Remember you have got options,when job hunting

One of the classic mistakes in job hunting is not recognizing your own skills. The tendency is to go for the same job again, not look for other possibilities.

The problem with that is that you're limiting your choices, in some cases severely, and reducing your chances of finding a job.

It also narrows your perspective for a career. If you want to be an accountant, there are plenty of different types of accountancy. Maybe you started off in payroll, but you don't have to confine yourself to that forever, and the better paying jobs are upscale, anyway.

In lower paying jobs, that lack of choice can be fatal, if you allow it to become normal. For every job you go for, there will be at least a couple you're missing, because the jobs have different titles, not different skills.

The term transferable skills isn't some obscure concept. A lot of skills work across a very wide range of jobs.

The obvious case would be administration. The common skills in admin cover virtually the whole spectrum of administration.

The trouble with going for generic jobs is that you may feel you don't have the basic skills, because it's a different industry.

That's not the case. Employers want skills first and foremost. They need the skills, not necessarily a track record in the industry as well. In some cases they want to train people in their own methods, which might be different from others in the industry.

If you're a great administrator, you can get a job in admin anywhere, in any industry, anywhere on Earth. Your skills are the big decider.

Figuring out where your skills can take you

Have a look at your skills list.

You'll probably have, in an office type job:

  • Computer literacy
  • Communications
  • Administration
  • Customer relations
  • Sales
  • Problem solving

OK, now-

Did you ever see a more transferable set of skills?

Those could apply to anything, any industry, anywhere. That's a particularly useful basic skill set, and you probably have most of them, if not all.

Experience in an industry counts, if it's current, and it's useful in context with the job. But it's not the only criteria, or anything like it.

A good interview, with that skill set, will establish the fact you're not going to have any particular difficulty doing the job, and you won't need to be trained in the basic stuff.

That's particularly important.

The basic training is the time consuming, expensive, mistake riddled, learning curve stuff. It takes years, and employers, understandably don't want to do that if they can avoid it.

The specific requirements of any job are a lot easier to learn if you know the basics, and any new starter will have to be taught those anyway.

So your skill set is a real asset, and you can use it to find jobs you may not have been even considering possible.

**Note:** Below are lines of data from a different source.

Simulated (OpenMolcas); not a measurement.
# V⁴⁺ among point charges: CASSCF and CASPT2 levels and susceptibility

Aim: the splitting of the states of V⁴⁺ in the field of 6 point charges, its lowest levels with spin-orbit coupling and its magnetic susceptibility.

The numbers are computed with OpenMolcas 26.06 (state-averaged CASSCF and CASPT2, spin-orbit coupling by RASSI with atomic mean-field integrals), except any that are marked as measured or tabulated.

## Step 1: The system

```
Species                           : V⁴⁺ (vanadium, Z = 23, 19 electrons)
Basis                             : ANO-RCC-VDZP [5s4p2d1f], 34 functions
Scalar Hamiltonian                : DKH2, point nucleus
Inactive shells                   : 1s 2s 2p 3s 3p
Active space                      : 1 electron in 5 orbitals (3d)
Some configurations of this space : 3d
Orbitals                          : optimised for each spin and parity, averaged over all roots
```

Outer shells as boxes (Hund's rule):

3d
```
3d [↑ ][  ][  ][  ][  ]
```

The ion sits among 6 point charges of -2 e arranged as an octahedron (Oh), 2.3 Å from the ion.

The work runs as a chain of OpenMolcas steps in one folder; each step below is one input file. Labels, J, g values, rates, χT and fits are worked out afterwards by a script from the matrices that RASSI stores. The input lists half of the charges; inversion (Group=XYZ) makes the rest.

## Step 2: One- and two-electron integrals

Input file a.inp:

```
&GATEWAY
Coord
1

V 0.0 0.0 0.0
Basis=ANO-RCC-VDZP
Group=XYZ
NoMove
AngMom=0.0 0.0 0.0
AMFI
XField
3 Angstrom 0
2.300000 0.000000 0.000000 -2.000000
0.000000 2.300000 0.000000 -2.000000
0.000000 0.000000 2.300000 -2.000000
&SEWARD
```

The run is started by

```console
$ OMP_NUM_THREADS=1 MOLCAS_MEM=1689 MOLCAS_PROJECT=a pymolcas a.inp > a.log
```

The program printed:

Examples of generic skills and careers are endless. Read the job ads for some totally different type of job, something you wouldn't normally apply for. See how many skills you have related to that job.

It'll soon become obvious that you're looking at jobs where you have at least the basic, and probably some of the advanced, skills.

Opportunities and career possibilities

There are always a few jobs available where you may only need some very minor additional skills to get a job, and perhaps a whole new career.

These are potentially very important opportunities..

Get in contact, ask whether you have the right skill levels, explain your position. You may find that you're a better chance than you think for the job. You may also get some useful advice, information, and some suggestions about your application.

The fact with jobs where you're almost qualified to do them is that in many cases the additional skills aren't that important.

If you have the really essential job skills, the employer may not be too worried about a bit of extra time to get you up to speed on the less important stuff. Other candidates usually aren't going to be fully covering all the skills, either.

All jobs are different in some ways. Even experienced people haven't done that particular job, when they apply for it. Some experienced people don't fit too well in some jobs, too, and that is an issue, sometimes a big one, for interviewers.

Remember another very simple point:

You won't get lost in these jobs. You do, already, know your way around most of any job using your skill set.

Have some confidence in yourself and your skills

Lack of self confidence can be a real problem for job hunters. You can talk yourself out of a job pretty easily, if you freeze up with self doubt.

It might seem bizarre, but even people who've been doing their own type of work for years can somehow convince themselves they can't go for a job.

It's one thing to see a job where you know what's involved and not go for it. It's quite another to talk yourself out of a job you can do, simply because you don't believe in your own skills.

Have some faith in your skills. You earned them.